Advertisements begin to appear in urban newspapers in the 1850s and national monthly magazines in the 1860s. At first only in black-and-white, color ads began to appear by the mid-1890s. Many (but not all) of the advertisements included in the Grinnell College collection are in color, and many take up a full page or are in the two-page-spread format. While ads for spring-motor driven, fully acoustic phonographs are the primary focus of the collection, ads heralding the availability of radios, either on their own or as a component alongside an electrified phonograph, are also included, along with a few ads for sound capture and playback technologies that developed around the middle of the 20th century.
We present below several themes that were drawn on by the recording industry and advertising agencies in their advertising. For each theme, one or a few ads will be presented as illustrations of them.
Celebrity Endorsement: Boasting about a company’s products was often validated in ads through celebrity endorsement. The celebrities are usually the musicians heard on the recordings but, as the second example illustrates, other celebrities can be enlisted.
Award Winning: Around the turn of the 20th century, recording companies sought out awards for their record players and phonograms at World Expositions. Such endorsements were utilized to the advantage of the “winning” recording companies even though who was doing the judging and on what criteria they were basing their awards are seldom if ever mentioned.

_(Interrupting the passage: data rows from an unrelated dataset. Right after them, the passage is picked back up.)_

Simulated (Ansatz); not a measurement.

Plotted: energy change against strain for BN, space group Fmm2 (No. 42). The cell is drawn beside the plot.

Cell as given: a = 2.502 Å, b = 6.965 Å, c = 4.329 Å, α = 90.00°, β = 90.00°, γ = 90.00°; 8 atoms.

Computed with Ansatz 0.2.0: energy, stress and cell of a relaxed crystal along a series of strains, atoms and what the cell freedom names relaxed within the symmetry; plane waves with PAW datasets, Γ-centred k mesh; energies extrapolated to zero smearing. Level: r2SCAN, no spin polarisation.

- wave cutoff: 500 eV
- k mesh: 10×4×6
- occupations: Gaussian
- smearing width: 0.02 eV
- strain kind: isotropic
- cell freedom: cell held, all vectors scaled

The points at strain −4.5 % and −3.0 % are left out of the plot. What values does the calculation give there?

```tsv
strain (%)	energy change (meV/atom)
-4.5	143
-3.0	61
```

A Phonograph for Every Stratum of Society: Recording companies produced a diverse array of phonographs, each targeting a market of consumers who could afford to purchase a phonograph whose price tag reflected their financial means. Remember when looking at the prices of these advertised phonographs that they ARE NOT in present-day dollars.
Breadth of Repertoire: Recording companies would often boast about the breadth of musical repertoire and styles that they made available, as the Victor company does in the final paragraph of this ad. “We produce something for everyone” is the pitch they were making to the general public.
Life-like Sound of Recordings: Recording companies often told their potential customers in their ads that there was no qualitative difference between experiencing a great performer’s voice (or the instrument they were performing) live and on a phonogram. This was, of course, not true, especially in the early decades of sound capture. There must have been a belief amongst creators of ads that if you tell the consumer public something consistently and over a period of time, they (the consumers) will come to believe it. [See also the ad about Edison’s “tone tests” in the Special Topics essay “Is the Phonograph a Musical Instrument” elsewhere on this website.]
Education and Edification: Many record company advertisements were directed to women, who were tasked with bringing up well educated and edified children. Having and playing in the home for the benefit of one’s children, recordings of “the best” music was pitched in ads—very consciously to mothers--as a means of accomplishing these ends.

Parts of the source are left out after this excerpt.